1298417Ontario Ltd. v. Lakeshore (Town), 2014 ONCA 802:
 In RBC Dominion Securities Inc. v. Merrill Lynch Canada Inc., 2008 SCC 54,  3 S.C.R. 79, at paras. 63-64, Abella J. (dissenting in part) summarized the test for remoteness of damages following a breach of contract:
The defining explanation of the contractual breach principles of reasonable foreseeability and remoteness is found in Hadley v. Baxendale... A court must therefore ask itself "what was in the reasonable contemplation of the parties at the time of contract formation" (Fidler v. Sun Life Assurance Co. of Canada,  2 S.C.R. 3, 2006 SCC 30, at para. 54).
The principle of remoteness "imposes on damage awards reasonable limits which are required by fairness" (Matheson (D.W.) & Sons Contracting Ltd. v. Canada (Attorney General) (2000), 187 N.S.R. (2d) 62, 2000 NSCA 44, at para. 69, per Cromwell J.A.). It aims "to prevent unfair surprise to the defendant, to ensure a fair allocation of the risks of the transaction, and to avoid any overly chilling effects on useful activities by the threat of unlimited liability" (Jamie Cassels and Elizabeth Adjin-Tettey, Remedies: The Law of Damages (2nd ed. 2008), at p. 352). This principle will be informed by the nature and culture of the business in question, and the particular contractual relationship between the parties... [Emphasis added.]

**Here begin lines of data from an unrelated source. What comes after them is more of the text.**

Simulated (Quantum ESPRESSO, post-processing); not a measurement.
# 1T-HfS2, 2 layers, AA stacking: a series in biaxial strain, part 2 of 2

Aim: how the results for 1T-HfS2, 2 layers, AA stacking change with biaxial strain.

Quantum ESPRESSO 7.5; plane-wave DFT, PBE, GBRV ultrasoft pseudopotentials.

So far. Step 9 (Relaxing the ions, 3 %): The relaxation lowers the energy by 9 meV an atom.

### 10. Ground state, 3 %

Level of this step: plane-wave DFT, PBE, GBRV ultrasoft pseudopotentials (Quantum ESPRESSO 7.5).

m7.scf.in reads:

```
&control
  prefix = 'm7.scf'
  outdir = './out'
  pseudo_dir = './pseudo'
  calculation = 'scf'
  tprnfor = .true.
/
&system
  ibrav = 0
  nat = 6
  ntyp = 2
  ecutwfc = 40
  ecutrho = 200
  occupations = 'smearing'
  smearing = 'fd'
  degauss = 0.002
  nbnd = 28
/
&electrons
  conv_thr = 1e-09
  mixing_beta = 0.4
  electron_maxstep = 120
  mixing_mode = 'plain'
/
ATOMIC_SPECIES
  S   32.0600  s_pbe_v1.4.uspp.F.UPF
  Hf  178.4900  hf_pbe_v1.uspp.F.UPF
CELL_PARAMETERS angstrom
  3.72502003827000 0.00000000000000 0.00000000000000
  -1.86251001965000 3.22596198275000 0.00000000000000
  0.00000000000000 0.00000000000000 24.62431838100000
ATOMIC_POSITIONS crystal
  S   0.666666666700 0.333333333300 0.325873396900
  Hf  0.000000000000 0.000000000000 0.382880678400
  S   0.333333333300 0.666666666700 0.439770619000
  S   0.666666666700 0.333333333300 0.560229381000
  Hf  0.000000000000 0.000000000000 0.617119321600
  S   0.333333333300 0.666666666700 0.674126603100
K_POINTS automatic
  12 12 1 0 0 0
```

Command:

 In Angela Swan and Jakub Adamski, Canadian Contract Law, 3d ed. (Markham, Ontario: LexisNexis Canada, 2012), at p. 480, the authors' helpfully frame the issue as "the determination of the extent of the risk that a promisor assumes when he makes a promise."
 In my view, the nature of the damages 129 claimed and the trial judge awarded was not in the reasonable contemplation of the parties when the contract was executed.